Other names | weeple, wuppie, wuppet |
---|---|
Type | Promotional merchandise |
Inventor(s) | Tom Blundell (BIPO, Inc.) |
Company | Weepuline, LLC |
Country | United States |
Availability | 1971–present |
Slogan | creative, effective promotion |
Official website |
The weepul (also known as a weeple, wuppie, or wuppet) is a small, spherical, fluffy pom-pom toy, with large, plastic googly eyes, and no limbs. Weepuls come in various colors. Usually weepuls possess antennae and also large paper feet, with an adhesive layer on the bottom, which is protected by a layer of plastic that is peeled off before deployment.
According to Rick Ebel, the weepul was created in 1971 by the Oklahoma City promotional firm, Bipo Inc. It was named by owner Tom Blundell after a stuffed doll his parents had taken to market several years earlier. Blundell figured the little-people stick-on would only be a flash in the pan, “but it just got a life to it, and it still isn’t ready to die.”[1][2]
In the Netherlands the weepul was introduced as a marketing tool in the 1980s by the name of wuppie. The wuppie was created by Tom Bodt and Eduard van Wensen, two promotion salesmen, who had been inspired by weeples which he discovered during a trip in the US in the 1970s. The wuppies became popular after Father Abraham featured the wuppies in one of his songs. World Unique Promotional Product Identity & Emotion is a backronym for wuppie.[3]
The wuppies became extremely popular in the summer of 1981. Wuppies were often given out as a prize from 1–900 numbers in the 1980s.
Netherlands comeback
Twenty-five years later, wuppies made a comeback in the Netherlands. In 2006, the Dutch supermarket chain Albert Heijn re-introduced wuppies in a new campaign connected to the FIFA World Cup 2006 under the motto Wup Holland Wup, a variation of Hup Holland Hup (Go Holland Go), a Dutch football chant.[4][5] Albert Heijn used wuppies produced in orange, red, white and blue as a collectible trading stamp, functioning as part of a loyalty program. Three wuppies and a fee of €2.49 Euro could be exchanged for a "mega wup". Albert Heijn's wuppie campaign with the World Cup Wuppie Song ("With a Wup, we will win the World Cup") proved popular. Dutch media reported that cars which displayed such "mega wup" on their dashboards were sometimes broken into.[6] A classroom of an elementary school in The Hague was burgled for its many wuppies on display in the window sills.
See also
References
- ↑ What's In A Name?, column by Rick Ebel, Igor – Naming and branding agency, November 2005
- ↑ Grundhauser, Eric (13 January 2017). "Rediscovering the Wonderful World of Weepuls". Atlas Obscura. Retrieved 12 January 2018.

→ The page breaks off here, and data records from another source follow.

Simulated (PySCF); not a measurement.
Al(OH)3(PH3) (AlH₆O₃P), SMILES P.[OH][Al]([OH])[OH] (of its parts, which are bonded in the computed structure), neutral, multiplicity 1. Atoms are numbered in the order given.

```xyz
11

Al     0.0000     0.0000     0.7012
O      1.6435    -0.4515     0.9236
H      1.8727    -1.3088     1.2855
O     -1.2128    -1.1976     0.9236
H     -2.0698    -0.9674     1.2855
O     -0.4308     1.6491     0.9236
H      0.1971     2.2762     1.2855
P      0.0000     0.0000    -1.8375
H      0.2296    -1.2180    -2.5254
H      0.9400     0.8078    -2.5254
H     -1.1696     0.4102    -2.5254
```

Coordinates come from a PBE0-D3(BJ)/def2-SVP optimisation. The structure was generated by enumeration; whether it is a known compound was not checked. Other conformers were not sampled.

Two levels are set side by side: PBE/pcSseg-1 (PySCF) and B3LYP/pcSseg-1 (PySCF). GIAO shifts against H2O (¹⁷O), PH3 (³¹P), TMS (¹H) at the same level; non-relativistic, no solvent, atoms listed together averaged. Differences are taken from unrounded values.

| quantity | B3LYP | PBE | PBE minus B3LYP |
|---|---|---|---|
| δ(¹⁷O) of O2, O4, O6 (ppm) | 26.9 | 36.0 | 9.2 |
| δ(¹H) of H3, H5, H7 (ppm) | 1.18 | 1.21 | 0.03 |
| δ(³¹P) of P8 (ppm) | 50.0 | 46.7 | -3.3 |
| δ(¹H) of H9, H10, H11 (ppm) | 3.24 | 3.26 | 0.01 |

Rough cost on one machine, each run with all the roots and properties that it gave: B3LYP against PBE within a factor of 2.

- ↑ De ontdekker van de wuppie in Amerika (The discoverer of the wuppie in America), news article Algemeen Dagblad, 20 June 2006
- ↑ "Onverwacht succes: de comeback van de wuppie" (Unexpected seller: the comeback of the wuppie) - Report from the RTL4 news of June 14. 2006
- ↑ ""Comeback Wuppie bij AH"". Archived from the original on September 24, 2008. Retrieved 2006-12-04.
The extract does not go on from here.